Author : Kabir Taneja

Expert Speak Raisina Debates
Published on Mar 03, 2021
With the absence of clarity in Chinese threat perceptions on terrorism, and next to no opportunities for independent corroboration of the same, Beijing’s counterterrorism thinking largely remains elusive.
Reading China’s approach to counterterrorism This is the 108th article in the series The China Chronicles. Read the articles here.
The recent detention of alleged Chinese spies in Afghanistan, who were reportedly in contact with the Taliban-aligned Haqqani Network, gave a rare glimpse of Beijing’s counterterror operations and policies. Afghanistan’s Wakhan Corridor in the country’s far north Badakhshan Province — a narrow strip of land that meets around Tajikistan, Pakistan, and China — has long been Beijing’s area of interest with regard to its attempts to control the Uyghur population and the insurgencies that emit from it. For this, China has previously reported thinking of setting up a military base in Afghanistan, already having a base just 12 kilometres from Wakhan in Tajikistan and a strong outreach to the Taliban, both officially and unofficially.

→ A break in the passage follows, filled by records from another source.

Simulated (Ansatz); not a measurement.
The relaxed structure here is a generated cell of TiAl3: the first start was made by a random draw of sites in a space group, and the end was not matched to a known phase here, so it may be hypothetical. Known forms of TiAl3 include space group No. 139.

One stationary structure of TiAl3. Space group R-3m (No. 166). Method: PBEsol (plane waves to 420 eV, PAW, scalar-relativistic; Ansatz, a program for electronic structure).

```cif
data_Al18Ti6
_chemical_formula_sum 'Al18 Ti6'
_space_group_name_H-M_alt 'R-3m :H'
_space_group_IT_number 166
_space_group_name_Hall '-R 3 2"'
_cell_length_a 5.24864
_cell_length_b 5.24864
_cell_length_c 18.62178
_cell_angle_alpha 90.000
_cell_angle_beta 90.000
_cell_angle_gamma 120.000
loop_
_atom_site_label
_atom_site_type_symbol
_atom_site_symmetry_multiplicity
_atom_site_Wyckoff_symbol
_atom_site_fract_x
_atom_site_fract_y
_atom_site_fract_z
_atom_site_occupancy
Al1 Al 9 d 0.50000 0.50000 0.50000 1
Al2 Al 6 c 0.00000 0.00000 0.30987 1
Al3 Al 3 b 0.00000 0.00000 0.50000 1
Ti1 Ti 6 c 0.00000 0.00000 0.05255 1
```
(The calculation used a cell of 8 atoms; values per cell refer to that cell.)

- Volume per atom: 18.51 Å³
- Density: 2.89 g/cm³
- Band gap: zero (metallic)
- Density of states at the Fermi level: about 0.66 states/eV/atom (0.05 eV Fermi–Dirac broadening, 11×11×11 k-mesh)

Afghanistan’s Wakhan Corridor in the country’s far north Badakhshan Province — a narrow strip of land that meets around Tajikistan, Pakistan, and China — has long been Beijing’s area of interest with regard to its attempts to control the Uyghur population and the insurgencies that emit from it.

China has a problem with its approach to countering terrorism, and much of that begins with the fact that it has very rarely defined the kinds of threats, violence, and effects posed by non-state actors to Chinese society and politics. With the absence of clarity in Chinese threat perceptions on terrorism, and next to no opportunities for independent corroboration of the same, Beijing’s counterterrorism thinking largely remains elusive. However, this does not mean China has not been concerned about terrorism, or that it has not acted upon protecting itself and its interests. With China’s exponential rise, and an economic and political reach now countering that of the US, as showcased today by its mammoth Belt and Road Initiative (BRI) project, Beijing’s views on terrorism are not going to be restricted to its geography, and have increasingly become expansive in order to protect its own interests, both nationally and internationally.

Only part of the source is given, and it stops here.